Speakers that are a great value!


I’ve been researching off the shelf speaker drivers quit a bit lately and smaller speaker companies as well.  I’ve been finding that companies like Fritz, Salk and Tekton offer incredibly well priced products.  I’m finding that with certain models, there really only appears to be small profit margin.  I understand that when you buy large quantities of drivers, you can get a small discount but still.

For instance, I’m seeing speakers that sell for $2000 might have $700 worth of drivers in them.  When you add in $100-$200 worth of crossovers, $100-$200 in cabinets, $50 for miscellaneous components like binding posts, damping material, wiring, solder or connectors you come up to around $1200 worth of raw components. Now add in labor to construct the boxes, possibly put veneer on them, solder and put together crossovers, install drivers and then ship the speakers, the value is really quite good.  I haven’t even talked about obtaining the woodworking tools to do such a product, rent on a building, utilities on that building and the labor costs if you have any employees. 

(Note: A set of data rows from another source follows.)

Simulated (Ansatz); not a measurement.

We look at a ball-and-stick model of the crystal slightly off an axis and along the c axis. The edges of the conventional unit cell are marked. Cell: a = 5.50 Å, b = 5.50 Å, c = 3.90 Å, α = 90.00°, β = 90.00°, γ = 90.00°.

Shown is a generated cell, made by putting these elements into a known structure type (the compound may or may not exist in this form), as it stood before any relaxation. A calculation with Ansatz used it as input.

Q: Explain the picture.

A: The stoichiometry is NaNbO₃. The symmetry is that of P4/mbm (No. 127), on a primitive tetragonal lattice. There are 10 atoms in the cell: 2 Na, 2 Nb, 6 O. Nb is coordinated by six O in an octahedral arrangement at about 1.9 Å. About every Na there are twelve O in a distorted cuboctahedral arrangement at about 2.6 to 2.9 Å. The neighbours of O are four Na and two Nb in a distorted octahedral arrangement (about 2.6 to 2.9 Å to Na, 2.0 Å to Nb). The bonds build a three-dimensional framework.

My point to all this is to open a discussion and to help people understand that there may only be a $400 profit margin on a $2000 pair of speakers.  I think that these are an exceptional value at full asking price and that should be taken into consideration when thinking about buying speakers from these manufacturers.  
I sometimes hear that these speakers are overpriced and that the value is not good and I would tend to strongly disagree!  
b_limo

Showing 2 responses by bondmanp

@blueranger  +1!  I have no idea what Ohm's profit margin was on my $2800/pr of Walsh 2000s that I bought 10 years ago.  But I have yet to hear a speaker under $10k that I would rather own.  That's $280 per year for many hours of beautiful music, and I think I have bought my last pair of speakers.  Another plus, every upstream upgrade I make has made my 2000s sound even better.
@mapman You know how big an Ohm fan I am. That said, I have heard a few of the Magicos, and the presentation is completely different from Ohms. The Magicos are much lower in distortion than many other speakers, including Ohm. While Magicos have more minimized the contribution from the box, they are still monkey coffins, and have a top-down sound. Ohms, IME, are neutral to bottom-up. It wouldn’t be much of a shoot out, with fans of both house sounds lining up with one or the other. A better shout out, IMO, would be a pair of the big Ohms with something like the Legacy Aeris, at twice the price.